The official guide, powered by On the Road magazine



Ringwood 1800-1950, this is the story of a community that gained an essential position in history, but is now a forgotten place.

The George Fockler family of Pennsylvania were the first to settle the area of Ringwood in the late 1790s. They built a home at the northwest corner of the intersection of Townline and 8th Concession (present Stouffville Rd. and Highway 48). In those days, Townline formed the boundary between Markham and Whitchurch Townships. Peter Wideman settled the southeast corner of the intersection in 1803. George and Elizabeth Brownsberger moved here from Pennsylvania in 1826. These pioneers began to clear the forest for farms. The first crops were sown and harvested by hand. They grew enough crops and raised enough animals as to be self-sufficient.

Another early resident was George Sylvester from Ringwood, England. He opened a general store on the northeast corner; when he became the first postmaster for the hamlet in 1856 – he named it Ringwood.

In the early days, we had a plank road (a board walk of sorts) that connected Stouffville to Richmond Hill, by way of Ringwood. The stagecoach used to pass our home. The driver, Mr. Marshall had one of the largest mustaches I have ever seen. We didn’t have much in those days – Silvester’s store, Philip Wideman’s marble shop (grandson of Peter), MacPherson’s wagon shop, and a blacksmith shop. There were only a half dozen houses scattered about.

Our early post office was not in Ringwood, but 2½ miles down 8th concession at Milne’s Sideroad. Newbury Button bought a farm on the west side of town. The Ringwood School was built in 1838, and the Ringwood Christian Church built in 1868. Ringwood School Class of 1925 [courtesy of W-S Museum] By 1870, the community grew to 100 residents with 21 businesses.

After a few years, a boom stuck. Business flourished, we had everything – 2 hotels, 2 general stores, 2 shoe shops, a harness shop, 2 sawmills, 2 cheese makers, a livestock dealer, 2 blacksmiths, a cider maker, a life insurance office, an auctioneer, a butcher, a shingle mill, 2 carriage makers, a builder, a weaver, and a flourmill.

A bunch of houses were added to Ringwood too. Every family along the road had 8 to 10 children each. Ringwood’s population grew to around 300 by 1886. The original one-room frame schoolhouse was replaced in 1887 with a red brick school, built northeast of the corners (it is still there today with the signage of a defunct church – “Jesus”).

Ringwood had one of the finest brass bands, with many Lehman boys belonging to it. The brass band supplied the music for the annual Orange Walk. The hotels doubled as a location for auctions: Button’s Ontario House Hotel ended the 1892 year with a sale of 20 first class pregnant ‘milch’ cows, 10 yearling steers and many sheep and pigs.

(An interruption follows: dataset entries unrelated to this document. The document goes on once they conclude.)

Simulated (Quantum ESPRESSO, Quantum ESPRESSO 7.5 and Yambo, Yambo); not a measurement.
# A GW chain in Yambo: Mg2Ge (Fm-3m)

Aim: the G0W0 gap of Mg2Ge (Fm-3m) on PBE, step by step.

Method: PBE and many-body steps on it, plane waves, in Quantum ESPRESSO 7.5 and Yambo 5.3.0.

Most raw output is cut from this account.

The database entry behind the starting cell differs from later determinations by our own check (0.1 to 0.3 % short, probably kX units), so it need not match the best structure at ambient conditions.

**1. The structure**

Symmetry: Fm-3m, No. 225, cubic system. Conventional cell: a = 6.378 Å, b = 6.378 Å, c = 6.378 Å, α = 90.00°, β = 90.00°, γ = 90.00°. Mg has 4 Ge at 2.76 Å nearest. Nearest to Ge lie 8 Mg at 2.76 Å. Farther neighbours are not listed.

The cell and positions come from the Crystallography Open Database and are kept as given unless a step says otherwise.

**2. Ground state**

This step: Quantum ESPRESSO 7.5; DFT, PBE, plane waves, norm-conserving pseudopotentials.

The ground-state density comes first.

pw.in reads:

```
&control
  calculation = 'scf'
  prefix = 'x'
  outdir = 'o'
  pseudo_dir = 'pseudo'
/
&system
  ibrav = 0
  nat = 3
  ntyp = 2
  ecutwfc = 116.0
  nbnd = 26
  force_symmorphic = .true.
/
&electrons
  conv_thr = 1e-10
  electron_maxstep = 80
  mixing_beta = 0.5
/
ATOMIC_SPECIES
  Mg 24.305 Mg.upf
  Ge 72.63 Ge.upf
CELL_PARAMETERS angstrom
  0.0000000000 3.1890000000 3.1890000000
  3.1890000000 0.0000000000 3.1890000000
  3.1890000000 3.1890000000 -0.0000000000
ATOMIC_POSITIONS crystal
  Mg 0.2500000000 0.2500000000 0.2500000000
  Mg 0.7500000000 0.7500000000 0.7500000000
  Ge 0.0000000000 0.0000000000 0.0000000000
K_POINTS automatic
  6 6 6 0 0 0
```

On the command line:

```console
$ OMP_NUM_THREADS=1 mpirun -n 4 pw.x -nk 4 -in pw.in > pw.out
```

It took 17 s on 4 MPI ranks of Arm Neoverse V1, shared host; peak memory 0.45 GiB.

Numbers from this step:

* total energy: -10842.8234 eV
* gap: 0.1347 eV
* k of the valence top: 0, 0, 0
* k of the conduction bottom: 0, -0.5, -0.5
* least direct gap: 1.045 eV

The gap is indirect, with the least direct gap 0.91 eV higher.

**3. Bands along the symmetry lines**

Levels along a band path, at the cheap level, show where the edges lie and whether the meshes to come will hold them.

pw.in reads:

Stivers’s Hotel began the new year of 1893 with the sale of household furniture and furnishings. For Thanksgiving of 1889, Messers and Brownsberger announced a shooting match to be held at Stiver’s Hotel; about 60 head of turkeys and geese will be the subject of No. 6 shot at a distance of 90 yards. Two of our own – Newbury Button and Jacob Grove were both appointed Justices of Peace for the County of York.

Alas, by 1900 the population of our community has fallen to 220, with 14 businesses – a 27% and 42% reduction respectively in just over 10 years. Attending the hockey matches is a great pastime. In 1916 the cost of entry was 15 cents, and presented an opportunity to see the Ringwood boys go head to head with Lemonville, Stouffville, Vandorf, Mt. Albert or Claremont.

The year of 1918 was shocking for the world, because of the war and for local matters. In March, Israel Schell was struck and killed by a street car in St. Catharines; he had been walking on the tracks – on account of the muddy conditions – and did not hear the car approach, which was reported to be travelling at excessive speed.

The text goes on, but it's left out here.